7 Replies Latest reply on Jun 10, 2014 2:22 PM by Patrick_Kutch

    Intel i350: promiscuous mode and SR-IOV



      I'm using CentOS 6.5 VM on Xen 4.3 Hypervisor.

      igb driver version is 5.0.5-k and igbvf driver version is 2.0.2-k.


      I'm trying to enable promiscuous mode on the VM.

      I configured a VLAN on a VF with 'ip link set ethXX vf xx vlan <id>'.


      The VM uses that VF and when I checked if packets were received in the VM I found that broadcast packets and packets with the VM's MAC address destination were received.

      But, packets with different MAC address destination were not received - promiscuous mode isn't working.


      I tried to enable promiscuous mode in the VM with 'ip link set ethXX promisc on' and the packets were still not received.


      Is there any other relevant command or configuration to enable the promiscuous mode?



        • 1. Re: Intel i350: promiscuous mode and SR-IOV

          Promiscuous mode is not allowed in a VF.  This is by design for security reasons.  Consider a hosting environment, I don't want a competitor that may have a VM running on the same physical box as myself being able to put themselves in promiscuous mode and seeing my traffic.

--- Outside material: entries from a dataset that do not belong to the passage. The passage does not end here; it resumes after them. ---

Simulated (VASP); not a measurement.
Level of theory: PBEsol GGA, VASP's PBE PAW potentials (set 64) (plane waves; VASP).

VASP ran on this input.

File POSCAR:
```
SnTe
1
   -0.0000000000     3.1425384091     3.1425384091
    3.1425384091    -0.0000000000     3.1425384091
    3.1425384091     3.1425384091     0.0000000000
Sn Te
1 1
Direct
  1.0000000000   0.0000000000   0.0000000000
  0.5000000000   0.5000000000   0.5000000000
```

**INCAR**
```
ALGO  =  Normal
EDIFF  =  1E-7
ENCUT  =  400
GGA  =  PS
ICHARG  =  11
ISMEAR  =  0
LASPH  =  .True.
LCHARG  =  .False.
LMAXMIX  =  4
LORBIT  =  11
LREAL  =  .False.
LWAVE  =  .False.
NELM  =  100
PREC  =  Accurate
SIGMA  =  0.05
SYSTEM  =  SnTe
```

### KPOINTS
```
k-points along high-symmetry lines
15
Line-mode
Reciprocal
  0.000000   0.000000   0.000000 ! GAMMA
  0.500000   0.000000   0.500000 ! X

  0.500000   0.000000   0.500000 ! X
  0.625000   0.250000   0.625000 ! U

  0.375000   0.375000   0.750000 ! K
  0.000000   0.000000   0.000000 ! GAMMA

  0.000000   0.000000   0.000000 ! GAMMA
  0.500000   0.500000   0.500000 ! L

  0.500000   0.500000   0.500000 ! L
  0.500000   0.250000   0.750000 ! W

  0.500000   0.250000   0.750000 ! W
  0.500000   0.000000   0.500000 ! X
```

          • 2. Re: Intel i350: promiscuous mode and SR-IOV

            Hi Patrick,

            Thank you for your help.


            The VM runs an application that requires a promiscuous mode.

            Is it a hardware or software limitation and can it be changed?



            • 3. Re: Intel i350: promiscuous mode and SR-IOV

              My marketing team would be upset with me if I didn't state that it isn't a limitation, but rather a thought-out design consideration :-)


              Now that that is out of the way - it is in hardware.  If you need a VM to be in promiscous mode then what you will need to do is to assign a whole PF to it.


              Hope that helps.



              • 4. Re: Intel i350: promiscuous mode and SR-IOV

                Hi Peter,


                Does that mean that I cannot run FW application in a VM using VFs as network interfaces, instead I will need to passthrough the full PF?




                • 5. Re: Intel i350: promiscuous mode and SR-IOV

                  I don't know what you mean by FW, nor who Peter is .  If you need to do much more than have basic Ethernet traffic to and from a VM then a VF is not going to work for you.


                  The VF's are very light-weight interfaces that by design do little more than pass packets, especially on 1Gb devices.  Newer 10G and beyond Intel devices have been adding additional SR-IOV features for VF's, however promiscous mode is not one of them and will likely not ever be one of them for security concerns.  If you need more features than are available on a VF and have a requirement to run your application in a VM then your best solution is to assign the entire PF (port) to your VM.





                  • 6. Re: Intel i350: promiscuous mode and SR-IOV

                    Hi Patrick,


                    Sorry for writing Peter, probably it was because of the late hour.

                    By FW I meant firewall, I have more than one tenant on the server and each would like to run it's own firewall on a different VLAN.

                    Therefore  I want to be able to configure the VFs to run in promiscuous mode on a given VLAN.

                    If a different Intel device does support this option I can change the card in my server.

                    If changes to driver could provide such options I'll be glad to make them but if it's hardware issue maybe future releases should take into account these applications.




                    • 7. Re: Intel i350: promiscuous mode and SR-IOV

                      No problem :-)


                      Did some digging and the folks that are smarter than I say that you should be able to do what you want (promiscous mode), however it is not supported in the drivers (PF and VF as they are.  We also cannot provide any direct support for you modifying the drivers yourself.  However, the souce for both are available on Source Forge and I wrote some docs to help folks understand how the drivers work so that they could customize them if they like.


                      The doc was written for a different 1Gb Intel device, however the same basic principles should apply. Try taking a look at:

                      Intel® 82576 SR-IOV Driver: Companion Guide


                      Hope that provides you some useful direction.